I don’t fly often. And when I do, I like to trust that the airline I’m flying will deliver my suitcase safely to my final destination. And yet, for the second time in two months, the airlines have let me down, allowing my luggage to take its own sweet time to meet up with me.
The first time I lost luggage was in December. I searched for my suitcase at baggage claim longer than anyone should have to, and couldn’t quite comprehend what was happening.
I just stood there at the halted carousel, anxious and wishful, like dog on an invisible leash longing for a slow squirrel across the street. Am I at the right carousel? Where was my suitcase? Is it stuck back under those black plastic curtains? Did someone take it off for me to save me from straining?
It was only after the baggage clerk tapped me on the shoulder and urged me to head in to the customer service office did reality set in.
My crap had taken a detour.
Thankfully, I was staying with family, and after a quick but expensive late night trip to a 24-hour Walgreens, I had most of what I needed to tide me over until my bag arrived a day later.
So when I jetted south for a speedy-quick getaway to Miami this past weekend, I tried to do the smart thing and whittle down my belongings so they would fit in a carry-on bag.
You know, so I would have my suitcase with me at all times. So that it would actually make it where I was going.
Except, the airlines had other plans.
You see, US Airways waited until I was handing over my boarding pass at the gate to tell me that there was no room left in the overhead compartments, and that my bag would need to be checked.
No problem, I thought, it will just be waiting for me on the jet way when I arrive, right?
Wrong. Instead, the agent delivered a plastic smile and an answer that, in my agitated state, sounded something like “Your bag will be happily checked all the way to your final destination, so you don’t need to worry about lugging all your precious shit around.” As if they were doing me a favor.

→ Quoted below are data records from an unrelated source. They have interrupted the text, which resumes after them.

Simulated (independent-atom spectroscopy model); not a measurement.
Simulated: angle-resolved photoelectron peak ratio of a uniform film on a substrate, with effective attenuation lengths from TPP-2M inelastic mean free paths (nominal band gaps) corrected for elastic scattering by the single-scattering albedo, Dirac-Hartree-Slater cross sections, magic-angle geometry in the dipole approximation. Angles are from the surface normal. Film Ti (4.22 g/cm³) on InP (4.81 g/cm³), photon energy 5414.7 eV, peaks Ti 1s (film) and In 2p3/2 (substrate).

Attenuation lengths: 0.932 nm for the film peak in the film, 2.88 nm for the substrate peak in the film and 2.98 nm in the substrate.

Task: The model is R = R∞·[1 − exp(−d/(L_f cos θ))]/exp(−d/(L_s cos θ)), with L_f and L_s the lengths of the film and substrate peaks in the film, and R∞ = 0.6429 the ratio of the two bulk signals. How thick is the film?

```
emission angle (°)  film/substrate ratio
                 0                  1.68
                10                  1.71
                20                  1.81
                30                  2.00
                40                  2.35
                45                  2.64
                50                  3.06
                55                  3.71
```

And wouldn’t you know it, one third of the overhead compartments on the flight were empty.
What’s funny about this whole situation is that every time I asked one of the gate agents if my bag would make it, I was assured that it would be, without a doubt, when I arrived to my final destination. They actually joked that my bag would make it there before I would.
Which I guess is airline speak for You’re Screwed, lady.
To say I was pissed when my bag wasn’t waiting for me at 2am is putting things mildly.
But, as they say, why waste energy being negative? I should have been grateful I decided to even wear clothes that day so that I wouldn’t be butt naked in public!
So, this got me thinking. Thinking about surprising benefits to losing my luggage. Seven surprising benefits, as it were:
1. Being free of material goods makes me reevaluate what I truly need. It’s empowering, really, to know that I can get by on so little. And by little, I mean the tiny-ass toothbrush and toothpaste the airline gave me in their toiletry bag.
2. If I actually had a suitcase with saline solution in it, I wouldn’t have had the opportunity to check out the unfamiliar neighborhood I was staying at in downtown Miami at three in the morning to desperately find a shady 7-11.
3. I’ve always wanted to give the natural make-up look a try. Now I could attempt it without cheating a bit.
4. A great test of the depth of my darling beloved’s love for me is re-wearing stinky jeans for the second day in a row.
5. Let’s be honest, that ragged Old Navy dress needed to be retired anyway.
6. Those shoes I packed would have given me blisters the size of Montana anyway. Besides, my trusty Dansko clogs let all those sexy young people in Miami know “Hey! I’m a Mom!”
7. Nothing says “Romantic Getaway” better than drying my hand-washed undies with a hairdryer in the hotel bathroom.
So, next you experience lost luggage, just remember that there’s a silver lining to the whole story.
And hopefully that silver lining isn’t the one in your suitcase.